Now if you’re familiar with Smokin’ at the Half Note, you may feel like “yeah, yeah, I heard it all before!” Well you may be more than pleasantly surprised. Wes and the trio truly “smoke” during these performances as they play extended chorus after chorus of the finest Jazz blowing only the best can offer. Don’t get me wrong, it’s the Wes that we all know and love. The hip lines are all there, the octaves, the block-chord soloing and the melodic beauty that has transfixed so many great guitarists like Pat Metheny, George Benson, Emily Remler, Terrence Brewer, Dave Stryker and countless others of that ilk. What gives this 2 CD set a step up is how much more this top shelf unit puts out, especially during the November 19th set where the shortest tune**, “Cherokee”, is a mere 10 minutes and 39 seconds of pure improvisational splendor compared to “The Song Is You” which gives the cats 16 minutes and 18 seconds to become fully immersed in the music allowing them to shine just a tad hotter and brighter resulting in “Maximum Swing!” 🙂 Suffice it to say…deep non-verbal communication and sympatico ruled the roost that night!

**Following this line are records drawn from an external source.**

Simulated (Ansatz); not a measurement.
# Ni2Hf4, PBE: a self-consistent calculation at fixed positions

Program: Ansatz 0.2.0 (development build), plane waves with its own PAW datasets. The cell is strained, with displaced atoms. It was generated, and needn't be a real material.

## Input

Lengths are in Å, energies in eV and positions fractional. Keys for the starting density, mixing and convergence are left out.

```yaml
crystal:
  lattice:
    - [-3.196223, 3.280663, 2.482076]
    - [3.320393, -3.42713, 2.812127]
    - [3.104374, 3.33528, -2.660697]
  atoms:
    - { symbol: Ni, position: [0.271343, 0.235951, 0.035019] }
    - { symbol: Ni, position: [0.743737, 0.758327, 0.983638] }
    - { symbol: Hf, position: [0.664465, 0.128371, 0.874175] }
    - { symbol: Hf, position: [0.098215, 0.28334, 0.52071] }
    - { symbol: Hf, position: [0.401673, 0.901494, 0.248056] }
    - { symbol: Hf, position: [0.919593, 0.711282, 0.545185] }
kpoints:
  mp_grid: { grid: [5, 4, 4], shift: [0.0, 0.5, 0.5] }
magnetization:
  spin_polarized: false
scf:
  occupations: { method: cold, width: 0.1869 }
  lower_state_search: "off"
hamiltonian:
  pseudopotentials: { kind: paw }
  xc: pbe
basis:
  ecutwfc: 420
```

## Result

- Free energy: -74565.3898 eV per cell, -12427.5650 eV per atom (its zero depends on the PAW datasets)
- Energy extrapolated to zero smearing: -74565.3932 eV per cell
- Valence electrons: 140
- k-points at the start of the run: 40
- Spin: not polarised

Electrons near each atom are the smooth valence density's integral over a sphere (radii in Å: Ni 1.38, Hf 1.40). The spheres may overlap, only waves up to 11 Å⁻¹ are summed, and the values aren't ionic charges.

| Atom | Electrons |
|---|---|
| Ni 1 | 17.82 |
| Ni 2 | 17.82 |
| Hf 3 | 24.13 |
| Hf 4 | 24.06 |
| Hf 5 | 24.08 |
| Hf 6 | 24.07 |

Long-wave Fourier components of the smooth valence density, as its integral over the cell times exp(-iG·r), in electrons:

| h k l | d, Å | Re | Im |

Of course, Wes and the boys deliver on all the tunes regardless of how long or how short they play. “Impressions”, “Laura”, “Cariba”, “Four on Six”, “No Blues”, “All The Things You Are” and “Birks’ Works” – amongst other tunes – get the same treatment as only Wes and Wynton’s Trio could offer. In today’s parlance this would be called a “Super Group” but back then – and I am purely speculating here – it “feels” like it was just the “fellas” getting together to make and play great music. And that they do! If you’re a fan of both Wes and the Wynton Kelly Trio, you’ll not be disappointed.
A slight caveat though…the sonic quality of the sets may be less than one expects these days. However, when it comes to the recorded performances, we’re not talking about today, we’re talking about specific moments in time that had no intention of being used over half a century later for purposes other than a radio broadcast or for someone’s personal and private listening in the case of Yoshio Tokui-san. Engineer Matthew Lutthans and producer Richard Seidel did more than the best they could given what they had to work with and I for one applaud the work they did do. It’s because of their devotion and love for this music that we get to hear Wes and the Wynton Kelly Trio in all their glory through whatever entertainment device one uses these days. Not an easy task at all but one that they knocked out of the park.
As I begin to wrap up this review, I need to mention the great 51 page booklet that comes with the 2 CD set. There are great interviews with Ron Carter – who subbed for Paul Chambers on the November 5th date – along with reminisces by Bill Frisell, Mike Stern, Marcus Miller (Wynton Kelly’s cousin once removed), Yoshio Tokui, Herbie Hancock, Engineer Matthew Lutthans, Producer Zev Feldman and a great article – including a track by track breakdown – by noted writer, music author and historian Bill Milkowski which is a truly great read that really gives context to this most historic musical document. The CD without the booklet would have been great, but the addition of the booklet makes it so much sweeter. Thank you Zev!
This 180-gram vinyl version of this set hits the stores this coming Friday, the 24th of November in line with Record Store Day and Black Friday with the CD and it’s digital counterpart being made available December 1, 2023.
I was fortunate to have received a CD copy so I cannot speak on the vinyl or digital versions but I am sure they will be just as good!
So, if you’re a fan of Wes Montgomery and think you’ve heard it all – even the bootlegged stuff – you just may be surprised with Maximum Swing. After all…theYoshio Tokui tapes are worth the price of admission alone as “This is the first time the public will be able to hear these free spirited performances” – Yoshio Tokui. SOLD!! 🙂
Thanks to Zev and all involved for their hard work and commitment in getting these performances out there. In the words of Alan Grant…”stay beautiful!” 🙂
*Bill Milkowski liner notes
** There is a shorter tune “Oh, You Crazy Moon” which is clocked in at 4 minutes and 27 seconds but is the last tune of that set, at least on this production.